Progress on air pollution: Is it cost-effective?
In this year's biggest environmental battle -- renewal of the clean Air Act -- the major arguments will hinge not on hard-to-pronounce chemicals and microscopic specks of dirt, but on dollars and cents.
Industrialists contend that the landmark legislation and its controversial regulations harm the economy by wiping out jobs and boosting the cost of just about everything. Is it worth adding several hundred dollars to the price of a new car, they ask, to remove those last few bits of pollution from exhaust pipes?
Environmentalists contend, as they always have, that a price tag should not be put on the nation's health. At the same time, they have gathered figures showing that the Clean Air Act, in fact, has helped the economy. Thousands of new jobs have been created to produce pollution-control devices, and costly health problems have been alleviated in many areas.
The Reagan administration (at the least) wants to speed up the process of controlling air pollution, according to Environmental Protection Agency (EPA) administrator Anne Gorsuch. Even though the Clean Air Act does not specifically provide for taking economic costs into account (a point that has been upheld in federal court cases), the administration says cost-benefit analysis should play a greater part in clean air decisions.
The Business Roundtable, a group of about 200 chief executives of major companies, this week added considerable weight to the Reagan side of the argument. In a report including 92 case studies, the group concluded that "Clean Air Act legislative and regulatory requirements have unnecessarily impeded enrgy development and industrial modernization and expansion, often without leading to improved air quality."

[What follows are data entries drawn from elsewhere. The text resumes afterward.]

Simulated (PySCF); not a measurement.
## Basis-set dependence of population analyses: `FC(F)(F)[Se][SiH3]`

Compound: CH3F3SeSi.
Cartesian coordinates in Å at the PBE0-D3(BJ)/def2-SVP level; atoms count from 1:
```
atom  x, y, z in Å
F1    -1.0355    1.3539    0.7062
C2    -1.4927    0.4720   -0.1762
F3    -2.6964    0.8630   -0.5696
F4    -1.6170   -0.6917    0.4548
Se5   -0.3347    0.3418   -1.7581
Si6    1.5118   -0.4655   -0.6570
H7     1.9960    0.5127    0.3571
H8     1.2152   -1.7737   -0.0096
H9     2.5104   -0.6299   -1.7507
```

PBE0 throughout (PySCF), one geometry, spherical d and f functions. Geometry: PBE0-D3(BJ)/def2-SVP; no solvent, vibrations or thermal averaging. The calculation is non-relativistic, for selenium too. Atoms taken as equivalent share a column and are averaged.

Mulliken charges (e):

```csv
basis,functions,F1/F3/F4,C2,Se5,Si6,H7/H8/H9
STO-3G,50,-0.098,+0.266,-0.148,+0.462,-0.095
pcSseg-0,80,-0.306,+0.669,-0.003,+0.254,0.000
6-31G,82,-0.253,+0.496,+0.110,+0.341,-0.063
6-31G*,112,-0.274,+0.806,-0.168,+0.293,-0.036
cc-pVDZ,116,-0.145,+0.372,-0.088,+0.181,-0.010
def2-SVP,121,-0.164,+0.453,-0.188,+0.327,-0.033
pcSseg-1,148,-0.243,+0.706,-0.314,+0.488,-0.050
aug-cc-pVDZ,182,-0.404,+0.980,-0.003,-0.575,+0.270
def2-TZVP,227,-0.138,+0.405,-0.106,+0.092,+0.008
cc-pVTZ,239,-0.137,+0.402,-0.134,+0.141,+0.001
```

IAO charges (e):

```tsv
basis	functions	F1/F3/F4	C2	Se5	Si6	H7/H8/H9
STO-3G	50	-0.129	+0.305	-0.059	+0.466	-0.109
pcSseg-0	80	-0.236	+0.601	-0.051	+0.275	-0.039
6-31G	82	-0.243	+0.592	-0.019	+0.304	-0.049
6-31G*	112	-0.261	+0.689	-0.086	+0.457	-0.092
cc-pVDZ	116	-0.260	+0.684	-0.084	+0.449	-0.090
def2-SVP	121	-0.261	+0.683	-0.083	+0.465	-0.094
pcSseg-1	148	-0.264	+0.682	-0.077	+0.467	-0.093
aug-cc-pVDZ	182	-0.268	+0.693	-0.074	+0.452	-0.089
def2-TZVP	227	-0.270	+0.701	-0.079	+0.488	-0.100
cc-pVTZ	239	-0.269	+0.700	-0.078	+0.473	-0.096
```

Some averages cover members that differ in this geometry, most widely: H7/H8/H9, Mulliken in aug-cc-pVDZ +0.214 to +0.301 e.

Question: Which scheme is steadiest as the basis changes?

As an example, the group cites a Shell Oil Company sulfur recovery plant that will cost 20 percent more ($11 million) because of an EPA requirement that the last 2 to 3 percent of residual sulfur be removed from a tail gas stream. In another case, a family-owned iron foundry in the Midwest (even though it voluntarily added pollution- control equipment) was required to install additional controls that could total 2 to 3 times the cost of all its production equipment and raise energy prices by 143 percent.